Elis F. Stenman started building his house in 1922 as anyone else would, with a timber frame, roof, and floors. But when this mechanical engineer and tinkerer began constructing the walls, he chose to use a decidedly different form of wood: newspaper.
The Rockport Paper House's walls, doors, and furniture are made of varnished newspapers—roughly 100,000 of them. 215 layers of paper were stuck together with a homemade glue of flour, water, and apple peels to make 1-inch-thick panels for the walls.
All the furniture, including a clock, desk, and chair, is functional and made entirely of paper. The only exceptions are the piano, which is only covered in paper, and the fireplace. The house has stood intact for over 80 years, with no more upkeep than the occasional varnishing. What's more, the walls and furniture are still readable, displaying headlines such as "LINDBERGH HOPS OFF FOR OCEAN FLIGHT TO PARIS."

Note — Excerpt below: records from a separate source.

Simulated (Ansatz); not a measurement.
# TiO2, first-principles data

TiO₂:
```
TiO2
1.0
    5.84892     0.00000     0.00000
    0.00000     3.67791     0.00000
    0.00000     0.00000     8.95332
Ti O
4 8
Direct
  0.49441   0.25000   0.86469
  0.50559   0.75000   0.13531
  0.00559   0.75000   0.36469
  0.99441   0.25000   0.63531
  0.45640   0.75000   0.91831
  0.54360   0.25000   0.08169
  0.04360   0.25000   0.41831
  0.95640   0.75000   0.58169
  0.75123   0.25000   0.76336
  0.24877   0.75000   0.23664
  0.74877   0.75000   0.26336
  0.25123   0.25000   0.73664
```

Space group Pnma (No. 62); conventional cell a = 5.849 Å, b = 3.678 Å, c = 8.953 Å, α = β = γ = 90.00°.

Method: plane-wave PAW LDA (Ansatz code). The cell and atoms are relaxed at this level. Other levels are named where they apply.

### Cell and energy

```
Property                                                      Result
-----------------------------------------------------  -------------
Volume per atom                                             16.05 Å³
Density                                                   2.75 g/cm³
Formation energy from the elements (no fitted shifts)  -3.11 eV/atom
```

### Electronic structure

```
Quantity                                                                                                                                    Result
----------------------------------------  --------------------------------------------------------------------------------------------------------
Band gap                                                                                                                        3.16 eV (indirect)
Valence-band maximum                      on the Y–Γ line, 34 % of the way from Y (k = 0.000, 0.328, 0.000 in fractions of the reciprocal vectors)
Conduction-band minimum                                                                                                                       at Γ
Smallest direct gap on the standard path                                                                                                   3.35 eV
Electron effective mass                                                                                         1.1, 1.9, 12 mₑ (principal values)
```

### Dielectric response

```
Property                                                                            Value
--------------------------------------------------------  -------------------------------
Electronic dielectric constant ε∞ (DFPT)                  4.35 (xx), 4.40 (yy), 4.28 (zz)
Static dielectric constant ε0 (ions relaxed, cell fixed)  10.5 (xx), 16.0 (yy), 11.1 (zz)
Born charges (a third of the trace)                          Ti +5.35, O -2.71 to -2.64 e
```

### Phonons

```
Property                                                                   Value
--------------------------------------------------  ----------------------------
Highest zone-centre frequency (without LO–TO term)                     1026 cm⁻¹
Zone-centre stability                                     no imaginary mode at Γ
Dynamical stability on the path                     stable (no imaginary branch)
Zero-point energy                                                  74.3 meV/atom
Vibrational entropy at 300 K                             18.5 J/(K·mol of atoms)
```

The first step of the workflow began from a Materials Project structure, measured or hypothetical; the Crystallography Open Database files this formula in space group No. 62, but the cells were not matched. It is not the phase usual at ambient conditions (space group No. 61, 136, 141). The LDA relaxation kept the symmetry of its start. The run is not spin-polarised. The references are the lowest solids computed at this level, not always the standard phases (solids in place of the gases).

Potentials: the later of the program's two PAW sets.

While the reasons why Stenman choose paper are unknown, it was certainly a thrifty option. Stenman moved out in 1930, and the house became a museum. Stenman's grandniece is now in charge of the house, which can still be toured today.
When you visit, keep an eye on the clock, which has a paper from each of the (then) 48 states on it. And don't ask to use the house's fireplace. It is technically usable, but—in a house made of paper and varnish—lighting a fire is probably ill-advised.